Switzerland is a wealthy nation, but as elsewhere, wealth is not evenly distributed. According to SRF, nearly 400,000 Swiss residents have assets exceeding CHF 1 million.

The richest 1% of taxpayers hold 45% of the country’s total wealth, while the bottom 62% own just 3%. The remaining 37% of taxpayers own the remaining 53%.
To join the wealthiest 1%, one needs a net worth of more than CHF 5 million. Wealth among the middle 37% ranges from CHF 100,000 to CHF 5 million, while the lowest 62% have assets between zero and CHF 100,000.
This concentration of wealth has fiscal consequences: the wealthiest end up paying the majority of the nation’s taxes. The top 10% pay around 86% of Switzerland’s wealth tax, and 53% of income tax revenue comes from the top 10% of earners. As a result, Switzerland’s wealthy have a disproportionately large impact on public finances.
This makes an upcoming vote particularly contentious. A proposed initiative would introduce a steep inheritance tax on estates exceeding CHF 50 million, sparking concern among some observers.
Launched in March 2024 by the Young Socialist Party (JUSO), the initiative calls for a 50% inheritance and gift tax on assets over CHF 50 million. The revenue would be earmarked for the ecological transformation of the economy.
Opponents warn the proposal could threaten family businesses, as much private wealth is tied up in company equity. To cover the tax bill, companies might need to be sold or broken up. As a result, many wealthy individuals and families have threatened to relocate abroad.

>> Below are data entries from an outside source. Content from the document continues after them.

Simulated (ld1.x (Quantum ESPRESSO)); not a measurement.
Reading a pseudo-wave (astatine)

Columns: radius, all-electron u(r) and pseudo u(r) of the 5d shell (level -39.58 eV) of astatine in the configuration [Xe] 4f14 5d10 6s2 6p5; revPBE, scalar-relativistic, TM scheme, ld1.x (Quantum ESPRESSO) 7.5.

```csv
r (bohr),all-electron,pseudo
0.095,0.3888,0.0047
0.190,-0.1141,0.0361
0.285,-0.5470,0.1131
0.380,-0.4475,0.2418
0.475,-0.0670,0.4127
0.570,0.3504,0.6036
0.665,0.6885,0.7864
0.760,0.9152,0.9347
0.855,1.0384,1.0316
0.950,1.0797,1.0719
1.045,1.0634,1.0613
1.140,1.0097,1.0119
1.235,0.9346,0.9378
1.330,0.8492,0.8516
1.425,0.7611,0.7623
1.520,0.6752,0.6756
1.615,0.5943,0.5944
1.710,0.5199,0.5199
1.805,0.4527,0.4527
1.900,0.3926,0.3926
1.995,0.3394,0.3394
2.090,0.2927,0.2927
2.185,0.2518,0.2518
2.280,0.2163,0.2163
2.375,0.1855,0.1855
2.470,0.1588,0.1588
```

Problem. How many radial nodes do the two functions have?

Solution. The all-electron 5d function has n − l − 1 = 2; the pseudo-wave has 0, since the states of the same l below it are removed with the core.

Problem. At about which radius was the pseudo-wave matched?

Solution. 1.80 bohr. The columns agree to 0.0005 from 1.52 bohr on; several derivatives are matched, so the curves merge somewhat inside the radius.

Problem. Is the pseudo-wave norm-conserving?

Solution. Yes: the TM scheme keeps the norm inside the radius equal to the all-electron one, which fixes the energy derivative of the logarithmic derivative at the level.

If the JUSO initiative passes—and assuming all of the wealthy remain in Switzerland—estimates from the University of Lausanne suggest it could raise an additional CHF 2.5 to 5 billion annually.
It’s likely that some wealthy people would leave the country, taking their taxes with them, if the initiative passed. However, predictions vary widely.
The proposal is expected to be voted on this autumn.